Track 2 is “Nosferatu Man”, which boasts the catchiest riff you’ll ever hear in 5/4. The theme in this track is violence rather than sex, hence the vampire-horror title and lyrics. Notably, this song is told from the point of view of the vampire. 


The lyrics of this song are much less direct than Breadcrumb Trail, they’re more impressionistic. They grapple less with the concept of being the victim of violence, but being its perpetrator. This is most clear in the final two verses, when his “teeth touched her skin” and subsequently his “queen is lying in her early grave”. As a young man becomes independent, he must be careful to not become a monster.
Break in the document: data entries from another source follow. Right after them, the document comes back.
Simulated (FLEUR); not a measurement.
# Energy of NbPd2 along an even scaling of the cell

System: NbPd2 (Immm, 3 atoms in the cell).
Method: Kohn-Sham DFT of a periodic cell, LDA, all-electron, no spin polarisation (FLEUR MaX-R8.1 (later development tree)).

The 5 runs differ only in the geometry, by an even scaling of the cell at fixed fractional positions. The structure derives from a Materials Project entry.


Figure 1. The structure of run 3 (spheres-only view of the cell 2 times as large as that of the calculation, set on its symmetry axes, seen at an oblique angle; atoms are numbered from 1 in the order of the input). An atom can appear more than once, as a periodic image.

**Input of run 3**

“Don Aman” brings us back to reality, and is probably the most easily relatable song on the album. Don is our character in this one, and he’s at a party that he doesn’t feel welcome at. His social anxiety is getting the better of him. “He thought of something he had just said, and how stupid it had sounded.” 


The guitar is slow and plodding in the opening, but anxious strumming starts up as he steps back into the house. Don sees “malice” and judgement in the eyes of the partygoers, and sees “the couples romancing, so natural”, implying he thinks that he could never be a natural lover. He compares the feeling of being at the party to “swimming underwater in the darkness”. 


After Don leaves the party he laughs at himself, and the tension finally releases with some distortion added to the guitar strumming. We return to the same slow riff as the intro, and next morning: “In the mirror, he saw his friend”. I see this as Don coming to terms with the fact that needing the approval of others is the real cause of his anxiety the previous night. He actually truly loves himself, and doesn’t need approval from others as long as he is “responsible” for his own decisions.


Side 2 of the LP starts with “Washer”, a dirge with some truly beautiful guitar arpeggios. The lyrics are again quite cryptic, more Nosferatu Man than Breadcrumb Trail. However, I share the common opinion that this song is essentially a suicide note. I’ve heard others say that Don’s resolution at the end of Side 1 is to kill himself, but I don’t see that from the lyrics, though it would segue nicely into this more direct statement of intent.


Evidence for the suicidal intent of the song would be the narrator’s statement that he “won’t be back here, though we may meet again” and “embracing thoughts of tonight’s dreamless sleep.” However, the resolve is not fully there. The narrator begs the listener to “promise me the sun will rise again.” This is the weakest voice that Brian McMahan squeezes out on the whole record, and shows the depths of despair that adulthood provides.


After the instrumental “For Dinner…”, we arrive at the grand finale of “Good Morning, Captain”. It tells the story of a naval captain who is the sole survivor of the destruction of his ship, who must beg for shelter after the disaster. When he awakes, he sees a child and says “help me”, only to be left in an empty house.


The lyrics of this song are my favorite on the album, as they perfectly border the direct storytelling of Breadcrumb Trail or Don Aman with the more vague Nosferatu Man and Washer. The setup is clear, but who the child is and what the captain wants from him is a mystery. I have a theory though: the child is the captain himself as a boy. After being thrown into the world, put through the wringer, then spit back onto land, the captain wishes to be cleansed of the knowledge of the horrors of the world. He’s sorry for what the boy will have to learn, and he misses the innocence of youth badly. 


In fact, “I miss you” is the climax of not only the song, but of the whole album. The narrator mourns the childhood that will never come back. The child will learn of sex, violence, death, and the hell of other people, and be left alone in the world as a result. This is what Slint is trying to say is the reality of the world with this album, and it had a profound effect on me as a young man. This may be true, but as I got older I realized it’s actually pretty nice and also possible to connect with other people, and I don’t really need to hear this lesson these days. However, it’s a powerful sentiment and told masterfully through the music. Give it a listen if you haven’t, especially if you’re like 16-22 years old.